Measuring the finacial performance of real-estate assets.

Part 1. Returns

In this three part series I'm going to be looking at how we can use data science to measure the finacial performance of real-estate (property) assets. I'll be introducing concepts from high finance (alpha $\alpha$ in part 2. and beta $\beta$ in part 3.), but adapting them for everyday use. In part 1. I first clean and prepare the Land Registry transaction data and explore the distribution of returns (pre-tax profits) we can expect form the UK housing market.

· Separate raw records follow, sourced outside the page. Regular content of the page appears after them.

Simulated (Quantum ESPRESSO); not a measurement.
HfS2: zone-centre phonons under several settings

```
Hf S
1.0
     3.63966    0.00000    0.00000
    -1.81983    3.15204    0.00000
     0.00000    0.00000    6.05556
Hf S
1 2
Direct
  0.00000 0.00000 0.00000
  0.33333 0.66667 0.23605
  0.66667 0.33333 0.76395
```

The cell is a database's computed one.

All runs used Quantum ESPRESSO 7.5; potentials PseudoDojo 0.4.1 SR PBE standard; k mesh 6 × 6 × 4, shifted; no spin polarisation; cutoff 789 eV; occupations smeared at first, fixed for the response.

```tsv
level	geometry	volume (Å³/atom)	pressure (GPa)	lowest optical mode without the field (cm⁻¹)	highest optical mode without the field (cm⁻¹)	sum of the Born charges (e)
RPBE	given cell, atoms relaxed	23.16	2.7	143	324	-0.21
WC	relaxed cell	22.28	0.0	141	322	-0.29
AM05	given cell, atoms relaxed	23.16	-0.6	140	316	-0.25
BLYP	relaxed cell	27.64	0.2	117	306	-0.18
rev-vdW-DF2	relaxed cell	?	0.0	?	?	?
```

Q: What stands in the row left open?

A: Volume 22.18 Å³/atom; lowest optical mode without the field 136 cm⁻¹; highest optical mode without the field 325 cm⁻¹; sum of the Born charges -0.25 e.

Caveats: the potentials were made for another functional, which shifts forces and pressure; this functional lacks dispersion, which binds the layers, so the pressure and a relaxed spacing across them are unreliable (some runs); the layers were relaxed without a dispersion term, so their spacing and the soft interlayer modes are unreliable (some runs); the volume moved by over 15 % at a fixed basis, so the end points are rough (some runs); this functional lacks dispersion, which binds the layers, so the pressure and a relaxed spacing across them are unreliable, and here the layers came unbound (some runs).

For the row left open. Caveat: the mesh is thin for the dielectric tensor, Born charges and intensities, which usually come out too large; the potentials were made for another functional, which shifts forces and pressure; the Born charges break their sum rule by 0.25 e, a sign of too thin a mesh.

1.0 Land Registry - Prices Paid database

I download the 'Prices Paid' data as a .CSV file from http://landregistry.data.gov.uk/. Here you can download the full dataset, but its 3+GB. For convinience I limit my sample to properties bought and sold in 2016. Below in the Land Registry's description of what is included. Each element on the list below corresponds to a column in the data file.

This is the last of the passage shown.